Analysts say Jacob Zuma should focus his State of the Nation speech on fixing the economy after a damaging labour strike and economic downgrades.
Analysts have urged President Jacob Zuma to arrest the country’s sluggish economic performance by announcing plans to ease anxious investors when he delivers his second 2014 State of the Nation Address (Sona) on Tuesday night. But Zuma will have stiff opposition from the labour union movement if these plans involve limiting the right to strike.
The five-month strike on the platinum mines has been blamed in part for the lower-than-expected first quarter economic growth figures, and the recent economic downgrades by ratings agencies.

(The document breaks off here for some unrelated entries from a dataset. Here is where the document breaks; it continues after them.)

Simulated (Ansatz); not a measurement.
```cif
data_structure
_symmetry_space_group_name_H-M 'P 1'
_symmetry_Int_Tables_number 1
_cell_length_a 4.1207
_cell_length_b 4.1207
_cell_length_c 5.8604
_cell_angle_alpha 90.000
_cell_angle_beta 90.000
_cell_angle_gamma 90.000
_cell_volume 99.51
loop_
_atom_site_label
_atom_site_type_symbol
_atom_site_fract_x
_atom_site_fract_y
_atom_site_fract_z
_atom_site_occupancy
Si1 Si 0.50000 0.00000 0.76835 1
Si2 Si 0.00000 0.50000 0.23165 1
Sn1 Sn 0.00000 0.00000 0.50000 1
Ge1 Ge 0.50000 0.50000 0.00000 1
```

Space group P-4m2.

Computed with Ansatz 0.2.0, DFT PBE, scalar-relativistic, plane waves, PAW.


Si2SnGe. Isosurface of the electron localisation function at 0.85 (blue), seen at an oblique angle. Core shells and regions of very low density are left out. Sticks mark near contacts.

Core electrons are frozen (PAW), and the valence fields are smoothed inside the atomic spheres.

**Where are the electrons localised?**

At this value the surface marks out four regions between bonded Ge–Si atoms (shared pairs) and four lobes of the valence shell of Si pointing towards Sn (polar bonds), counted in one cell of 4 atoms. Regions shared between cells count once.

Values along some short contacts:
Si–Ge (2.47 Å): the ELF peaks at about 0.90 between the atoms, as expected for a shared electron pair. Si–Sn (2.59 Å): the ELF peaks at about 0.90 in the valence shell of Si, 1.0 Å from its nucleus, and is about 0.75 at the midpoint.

Approximately 70 000 platinum mineworkers have been on strike, demanding salaries of R12 5000. On Tuesday, platinum producer Impala Platinum told the South African Press Association that it was hopeful a meeting with the Association of Mineworkers and Construction Union (Amcu) would happen “soon”, to finalise a wage agreement and bring an end to the strike.
“His speech is likely to be aimed sharply at the investor community,” Mzukisi Qobo, a politics lecturer at the University of Pretoria, said in a June 13 phone interview with Bloomberg. “He would want to give them a sense that the government has a grasp of the kind of challenges facing the economy and is committed to doing something about them.”
Last week, the ANC acknowledged that the unresolved strike was hurting the economy.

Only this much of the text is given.